Question

Given below are two statements :
Statement I : The correct order in terms of bond dissociation enthalpy is \( Cl_2>Br_2>F_2>I_2 \).
Statement II : The correct trend in the covalent character of the metal halides is \( SnCl_2>SnCl_4 \), \( PbCl_2>PbCl_4 \) and \( UF_4>UF_6 \).
In the light of the above statements, choose the correct answer from the options given below :

• A. Both Statement I and Statement II are true
• B. Statement I is false but Statement II is true
• C. Statement I is true but Statement II is false
• D. Both Statement I and Statement II are false

Hint:

Fluorine's anomalous low bond enthalpy is a classic exam question—always attribute it to inter-electronic repulsion of lone pairs due to its tiny size.

Answer 1

The Correct Option is C

Step 1: Understanding the Concept:
Bond dissociation enthalpy in halogens is affected by bond length and lone pair-lone pair repulsions.
Covalent character in metal halides is determined by Fajan's Rules.

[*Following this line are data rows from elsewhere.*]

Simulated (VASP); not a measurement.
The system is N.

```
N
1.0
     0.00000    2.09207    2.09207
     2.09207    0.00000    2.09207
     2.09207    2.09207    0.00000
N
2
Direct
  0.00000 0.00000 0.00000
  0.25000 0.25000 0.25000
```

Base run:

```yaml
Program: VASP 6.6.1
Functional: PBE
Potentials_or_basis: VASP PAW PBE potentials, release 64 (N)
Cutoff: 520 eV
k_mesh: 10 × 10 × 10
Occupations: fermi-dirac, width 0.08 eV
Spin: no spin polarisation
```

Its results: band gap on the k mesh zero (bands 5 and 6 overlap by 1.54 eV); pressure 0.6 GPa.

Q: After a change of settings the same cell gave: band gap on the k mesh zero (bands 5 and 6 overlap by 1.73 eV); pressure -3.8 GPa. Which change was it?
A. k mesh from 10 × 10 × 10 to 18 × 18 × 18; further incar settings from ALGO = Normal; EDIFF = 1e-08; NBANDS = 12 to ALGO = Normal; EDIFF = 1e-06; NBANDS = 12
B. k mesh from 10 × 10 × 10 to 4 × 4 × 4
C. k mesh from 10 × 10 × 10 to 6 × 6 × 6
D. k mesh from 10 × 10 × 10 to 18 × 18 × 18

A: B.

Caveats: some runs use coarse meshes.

Step 3: Detailed Explanation:
Statement I: In general, bond strength decreases down a group as size increases. However, \( F_2 \) has a very small bond length, leading to significant repulsion between the non-bonding lone pairs on adjacent fluorine atoms. This weakens the F-F bond, making it weaker than Cl-Cl and Br-Br bonds. The correct experimental order is \( Cl_2 (242.6)>Br_2 (192.8)>F_2 (158.8)>I_2 (151.1) \text{ kJ/mol} \). This statement is true.
Statement II: According to Fajan's Rules, smaller cations with higher positive charges have greater polarizing power and thus more covalent character. In pairs like \( SnCl_2/SnCl_4 \), \( Sn^{4+} \) is smaller and more highly charged than \( Sn^{2+} \), so \( SnCl_4 \) is more covalent than \( SnCl_2 \). Similarly, \( PbCl_4>PbCl_2 \) and \( UF_6>UF_4 \) in terms of covalent character. The statement provides the reverse trend. This statement is false.

Step 4: Final Answer:
Statement I is true, but Statement II is false.